You can handle this, and for much cheaper. I'm on my second lithium system using batteries from Amazon. My recent van build got a 300ah LiTime which is a fantastic performer so far. It was about $1k. The thousands of positive reviews talked me in to it. I'm currently finishing a 2nd lithium setup in my work rig, 560ah of Chins brand, also from Amazon. I went with 2 280ah because they were so cheap, $509 right now! I paid much more and still thought it was cheap, about $750 per IIRC.

All you need is to upgrade your battery and switch from an isolator between your chassis and van batteries to a DC to DC charger. You can probably skip the solar all together. Solar installs get expensive quick.

I have been very happy with the Kisae DCtoDC that was recommended to me by the electrical gurus here.

- Do you need an inverter? If not just get a simpler lithium AC charger (Noco or the like) and keep it topped up at home.
- How long do you need power when parked? This will entail a basic homework assignment of adding up your power needs. Not really hard to do, especially with so much info out there on mobile living nowadays. Avoid microwave/hair dryer/AC electric needs while camping and your battery will go a lot longer.

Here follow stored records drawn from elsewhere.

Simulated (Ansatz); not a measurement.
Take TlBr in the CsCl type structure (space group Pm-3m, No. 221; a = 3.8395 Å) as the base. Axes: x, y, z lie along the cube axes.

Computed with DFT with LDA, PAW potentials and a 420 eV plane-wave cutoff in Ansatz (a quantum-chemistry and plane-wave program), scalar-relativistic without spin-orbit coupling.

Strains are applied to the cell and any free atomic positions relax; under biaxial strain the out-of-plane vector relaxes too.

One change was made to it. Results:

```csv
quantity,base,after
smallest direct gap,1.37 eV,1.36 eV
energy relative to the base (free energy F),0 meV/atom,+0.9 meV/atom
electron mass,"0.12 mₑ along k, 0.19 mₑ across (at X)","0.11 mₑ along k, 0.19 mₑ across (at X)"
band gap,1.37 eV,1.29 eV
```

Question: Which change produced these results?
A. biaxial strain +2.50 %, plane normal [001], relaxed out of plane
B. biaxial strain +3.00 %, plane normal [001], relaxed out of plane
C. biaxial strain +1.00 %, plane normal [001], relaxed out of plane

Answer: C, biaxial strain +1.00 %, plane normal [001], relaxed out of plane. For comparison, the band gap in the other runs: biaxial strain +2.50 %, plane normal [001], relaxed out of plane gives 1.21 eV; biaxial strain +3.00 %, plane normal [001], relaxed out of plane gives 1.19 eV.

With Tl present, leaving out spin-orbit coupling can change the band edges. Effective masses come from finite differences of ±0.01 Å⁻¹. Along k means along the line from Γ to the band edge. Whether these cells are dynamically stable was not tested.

Assuming your present setup will allow a battery this size (It's lithium so best mounted inside the van) and that your wiring doesn't need to all be upgraded, though it's not expensive if it does, here is you a mostly complete system for less than a grand. Add some good quality DC breakers and get fancy with a shunt/monitoring system if you prefer and you're still out less than $500 more.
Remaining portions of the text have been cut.